If you’ve ever seen one of those “When Animals Attack,” reality television shows, you know they’re based on stories and sometimes graphic video footage of animals attacking people. Sometimes the result is humorous, with the human simply being embarrassed by the encounter. Other stories end in tragedy.
Many who watch these shows walk away concluding that the animals were at fault. In my opinion, the human involved causes about 99% of these attacks. What kind of knucklehead decides to walk up and try to pet a bear and her cub or a mother moose and her calf? Even in those tragic situations where children are hurt by animals, domestic or otherwise, it’s usually an adult human who is at fault, not the animal.
The problem with the knee-jerk reaction of blaming others, human or otherwise, when situations “go bad” is that most people never seem to get around to looking at the possibility that they might be the cause, or at least part of the problem.
Back when my daughter was in college, I highly encouraged her to take an interpersonal communication course because I believe understanding human communication and developing great communication skills are critical to success in life. In the second week of the course, her professor assigned a “Self Analysis Paper.” They’d only covered two chapters in class and were only two weeks into the semester and the professor was basically sending the message, “If you want to understand communication and relationships, you have to take a look at and understand yourself first.”
What a novel concept! If you want to understand how communication works (or doesn’t), take a look at yourself first! Understand why you think the things you think and feel the things you feel, and thus say the things you say, and act the way you act, BEFORE you start trying to figure out why and how the other person is flawed and therefore to blame for the communication failure.
Just like the humans who only look outward and blame animals for an attack, we all need to stop looking outward when there’s a communication failure, and instead, pause and analyze ourselves and our role in the situation first.
• What was my role in the communication failure?

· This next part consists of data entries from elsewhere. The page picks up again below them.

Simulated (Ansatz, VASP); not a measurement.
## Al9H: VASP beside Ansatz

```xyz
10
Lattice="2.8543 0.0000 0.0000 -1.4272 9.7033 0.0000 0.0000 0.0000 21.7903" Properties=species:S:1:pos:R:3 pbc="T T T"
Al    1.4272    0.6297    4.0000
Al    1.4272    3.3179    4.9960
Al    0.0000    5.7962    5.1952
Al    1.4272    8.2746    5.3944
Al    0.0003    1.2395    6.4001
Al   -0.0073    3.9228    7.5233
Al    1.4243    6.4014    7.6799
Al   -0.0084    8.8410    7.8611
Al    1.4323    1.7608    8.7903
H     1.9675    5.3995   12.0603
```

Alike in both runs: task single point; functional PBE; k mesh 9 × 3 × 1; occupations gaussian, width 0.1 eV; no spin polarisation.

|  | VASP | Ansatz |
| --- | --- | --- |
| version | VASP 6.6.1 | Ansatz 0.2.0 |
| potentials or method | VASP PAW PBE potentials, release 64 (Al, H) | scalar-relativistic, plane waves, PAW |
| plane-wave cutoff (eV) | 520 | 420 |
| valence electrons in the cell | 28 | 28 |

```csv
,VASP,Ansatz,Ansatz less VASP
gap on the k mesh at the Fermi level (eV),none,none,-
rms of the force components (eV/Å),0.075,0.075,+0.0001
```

• Why did I act or react the way I did?
• What caused me to feel the way I felt?
• What responsibility can I take?
• How can I do better next time?
• What can I do and say differently next time?
• How can I improve my skills (communication, conflict, and other relationship skills)?
• What can I do to make my relationships better?
The answers to questions like these will not only become more self-aware, but can be acted upon and even shared with others to take the first steps in understanding and improving our relationships.